Lonni Jackson is Executive Director at The Mustard Seed Foundation, in Falls Church, VA, where he oversees their granting in Europe and Africa. He has been on PCP’s steering committee since 2017, serving as its chair from 2019 – 2022. Ask Lonni about raising service dogs, working at a foundation as it sunsets, and anything related to the Seattle Seahawks. Lonni has three adult children: Charlie, Nathan and Grace, and lives with his wife Cheryl in Falls Church, Virginia. You can email him at ljackson@msfdn.org

Thirteen years ago I attended my first PCP conference, at Reynolds Plantation, Georgia.  The group was winsomely known as PIGS (Professionals in Grantmaking Society), and the vibe was very much an “Old Boys” club.  That is not to say people were uninviting or cliquish.  I was simply intimidated walking amongst the giants of Maclellan and Murdock, Cornerstone and Stewardship.  These people knew what they were doing, had been doing it a long time, and spoke philanthropy lingo I had not yet mastered.  What could I contribute to such a group? 

Yet I also detected something special there. I sensed that important conversations were happening all around me – conversations that went deeper than a desire just for “professional development.”  Because I felt out of my league, I didn’t seriously consider returning to PIGS. But in the ensuing years I also couldn’t shake the sense that there was more for me in this community of believers who, like me, sought to build God’s kingdom through an unusual profession working in unique spaces. Moreover, I began to wonder if perhaps I might have something to give back to the community as well.
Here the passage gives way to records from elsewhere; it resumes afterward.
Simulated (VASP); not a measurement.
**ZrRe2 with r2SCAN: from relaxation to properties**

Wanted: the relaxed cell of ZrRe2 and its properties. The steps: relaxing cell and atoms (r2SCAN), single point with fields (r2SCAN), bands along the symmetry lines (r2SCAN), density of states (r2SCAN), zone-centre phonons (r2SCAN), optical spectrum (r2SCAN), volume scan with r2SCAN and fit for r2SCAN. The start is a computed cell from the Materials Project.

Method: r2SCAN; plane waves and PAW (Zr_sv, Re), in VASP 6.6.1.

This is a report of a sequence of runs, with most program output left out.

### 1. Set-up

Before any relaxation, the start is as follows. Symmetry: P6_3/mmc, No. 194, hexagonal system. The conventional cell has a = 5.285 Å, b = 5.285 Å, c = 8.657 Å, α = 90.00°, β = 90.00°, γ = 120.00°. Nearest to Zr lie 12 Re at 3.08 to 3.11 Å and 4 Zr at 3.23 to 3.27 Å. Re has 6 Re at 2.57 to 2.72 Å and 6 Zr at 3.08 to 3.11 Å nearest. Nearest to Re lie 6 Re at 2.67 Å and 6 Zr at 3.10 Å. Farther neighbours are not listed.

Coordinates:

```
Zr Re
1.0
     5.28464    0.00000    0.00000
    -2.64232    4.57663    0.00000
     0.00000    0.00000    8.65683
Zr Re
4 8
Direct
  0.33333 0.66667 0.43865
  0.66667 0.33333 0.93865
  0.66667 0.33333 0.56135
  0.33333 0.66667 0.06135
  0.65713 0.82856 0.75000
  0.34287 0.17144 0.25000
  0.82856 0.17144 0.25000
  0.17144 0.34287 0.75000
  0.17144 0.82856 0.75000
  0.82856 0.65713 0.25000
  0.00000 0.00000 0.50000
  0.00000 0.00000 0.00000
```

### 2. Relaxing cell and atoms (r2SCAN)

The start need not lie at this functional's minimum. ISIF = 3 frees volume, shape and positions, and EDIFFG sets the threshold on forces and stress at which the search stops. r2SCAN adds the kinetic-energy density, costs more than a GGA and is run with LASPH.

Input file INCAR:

In 2017 that nagging sense finally prompted me to return to PIGS, now renamed Professionals in Christian Philanthropy. The gathering immediately felt different. Christian philanthropy was (and continues to be) changing rapidly, with lots of new staff, and even new foundations, launching into the work and grappling with challenging issues and questions. The vibe was more dynamic. The “giants” were still there – thank goodness! – but in a group that was growing and had many new faces, they helped keep the gathering intimate; grounded.   

PCP now seemed like a true community of give and take. I did both – give and take – at that conference in 2017, and was delighted to realize how valuable both were. I’d found both my voice and my people, and decided I’d be coming back every year. I also wanted to find ways to get more involved, and doing so proved incredibly rewarding.

Last month, sitting in the Great Hall at Glen Eyrie’s Castle during our conference, I scanned the room and marveled at how far we have come since my first conference in 2010, and even since my “renewal” in 2017.  PCP continues to grow, with our membership now twice what it was just six years ago. We’re enriched by the perspective, experience, questions, and wisdom each new member brings, and enlivened by the give and take across all members of our community. Our offerings to our community are also more robust than ever before.

But more than the numbers, I marveled at the expanded senses of purpose and community that animate PCP. These have always been embedded in our group, but now they have become our hallmarks. On the final day of the conference Steve Mayer shared a vision for PCP that the Steering Committee is asking us all to consider, and I am excited about it.  He spoke about every member being plugged into an active network that will enable us to realize our collective potential and kingdom impact. He also spoke about making the big room small, working to keep that sweet sense of intimacy we all value. Still scanning the Great Hall, and with this vision for PCP in mind, I wondered what our annual conference might look like five or six years from now.  

I believe it will be a room full of colleagues. Some will be greeting friends they’ve known for years or even decades. Others will be coming for the first time, but they will be meeting in person people they’ve worked with in cohorts or communities of practice. The conference will still be a major touchstone for our community, but will be only one of many times throughout the year that members gather (virtually or otherwise) around shared questions, problems, and opportunities. New and old PCP members will explore new topics, pilot new ideas, and find new shared interests with each other.

The future envisioned for PCP is one in which the relationships in our community grow deeper even as they grow in number. It is one in which the community enables its members to grow their kingdom impact, and one in which we can accomplish more together than we could apart. Being a part of this purposeful community has been one of my true joys over the past six years. I can’t wait to see what the next six years bring.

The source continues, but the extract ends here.